Conjecture about $A f(x) = f(g(x)) + f(h(x))$

Question

Let a given real $A$ satisfy $0 < A < 2$.

Conjecture :

For any real entire nonconstant $f(x)$ there exist real entire $g(x)$ and $h(x)$ such that

$A f(x) = f(g(x)) + f(h(x))$

or

$ A f(x) = f(g(x)) - f(h(x))$

is satisfied.

Is this true ?

If its true , then how to compute $g(x)$ and $h(x)$ efficiently ?

edit

I changed the question due to HansEnglers comment. Basically I assumed the equations to hold on a real interval but because of analytic continuation the equation must hold everywhere.

edit

edit 2

I added the condition that $f(x)$ needs to be a nonconstant function. ( I am tempted to wonder if I need to say nonpolynomial )

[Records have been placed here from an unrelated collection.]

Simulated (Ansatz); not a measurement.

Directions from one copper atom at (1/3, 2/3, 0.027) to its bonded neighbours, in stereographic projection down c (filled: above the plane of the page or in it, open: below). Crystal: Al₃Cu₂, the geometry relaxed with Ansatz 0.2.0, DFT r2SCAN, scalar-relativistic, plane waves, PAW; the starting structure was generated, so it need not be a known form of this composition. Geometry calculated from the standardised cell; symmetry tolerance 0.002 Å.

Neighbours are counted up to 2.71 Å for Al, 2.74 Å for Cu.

This edit is thanks to the comment of user43208.

edit 2

Answer 1

The conjecture is false. Consider $ A = 1 $ and $ f ( x ) = \frac 1 2 \left ( 1 + \frac 1 { 1 + x ^ 2 } \right ) $, both satisfying the requirements of the problem. for any $ x \in \mathbb R $ we have $ \frac 1 2 < f ( x ) \le 1 $. Therefore for any $ y , z \in \mathbb R $ we have $ f ( y ) + f ( z ) > 1 $ and $ f ( y ) - f ( z ) < \frac 1 2 $. This means that $ A f ( x ) = f ( y ) + f ( z ) $ and $ A f ( x ) = f ( y ) - f ( z ) $ never happen for any $ x , y , z \in \mathbb R $.